Yes, this is always true. The equivalence principle says that locally, spacetime is always equivalent to flat spacetime. That means that locally, we can always choose Minkowski coordinates, and the metric will have the Minkowski form. Therefore we can always make the determinant of the metric be $-1$. By rescaling the coordinates, we can also make the determinant of the metric have any other desired (negative) value.

Answer 2

A somewhat higher-brow answer is that volume forms on a manifold have no local invariants.

Let the "model space" for a "volumed" geometry be $(\mathbb R^n,\mu)$, where $\mu=\mathrm dx^1\wedge...\wedge\mathrm dx^n$.

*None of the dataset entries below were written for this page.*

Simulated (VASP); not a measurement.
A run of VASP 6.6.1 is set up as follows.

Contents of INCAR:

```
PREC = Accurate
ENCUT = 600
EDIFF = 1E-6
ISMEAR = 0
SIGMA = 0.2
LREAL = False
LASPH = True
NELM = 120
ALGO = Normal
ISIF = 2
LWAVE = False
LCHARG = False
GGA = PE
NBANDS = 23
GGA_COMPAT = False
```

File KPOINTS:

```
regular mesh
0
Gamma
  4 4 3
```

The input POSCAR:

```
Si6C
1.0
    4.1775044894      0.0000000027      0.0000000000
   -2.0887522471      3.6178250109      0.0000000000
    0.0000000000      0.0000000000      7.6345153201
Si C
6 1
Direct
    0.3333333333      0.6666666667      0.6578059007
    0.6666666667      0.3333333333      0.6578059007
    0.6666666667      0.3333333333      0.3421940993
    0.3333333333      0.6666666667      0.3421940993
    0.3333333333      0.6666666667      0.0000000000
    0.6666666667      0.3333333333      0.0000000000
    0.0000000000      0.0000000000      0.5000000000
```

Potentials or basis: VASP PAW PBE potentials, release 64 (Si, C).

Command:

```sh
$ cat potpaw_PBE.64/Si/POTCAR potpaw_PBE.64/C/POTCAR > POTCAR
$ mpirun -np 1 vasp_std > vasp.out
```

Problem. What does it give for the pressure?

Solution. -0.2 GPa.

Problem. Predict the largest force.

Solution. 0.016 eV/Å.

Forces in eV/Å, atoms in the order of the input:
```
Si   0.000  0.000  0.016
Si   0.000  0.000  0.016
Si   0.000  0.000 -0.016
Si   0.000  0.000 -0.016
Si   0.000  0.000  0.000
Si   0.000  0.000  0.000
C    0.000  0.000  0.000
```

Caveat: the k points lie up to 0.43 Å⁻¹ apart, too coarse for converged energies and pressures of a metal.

Let $M$ be an $n$ dimensional, smooth, orientable manifold with positively oriented volume form $\omega$. Then any $x\in M$ has some open neighborhood $U\subseteq M$ such that there is a smooth local diffeomorphism $\psi:U\rightarrow\mathbb R^n$ for which $\omega=\psi^\ast\mu$.

This can be restated in "lowbrow" coordinate language that one may always find a coordinate system where $\omega=\mathrm dx^1\wedge...\wedge\mathrm dx^n$.

So essentially all volume forms "look like one another" locally, and there is no analogue of the Riemann curvature tensor for volume forms.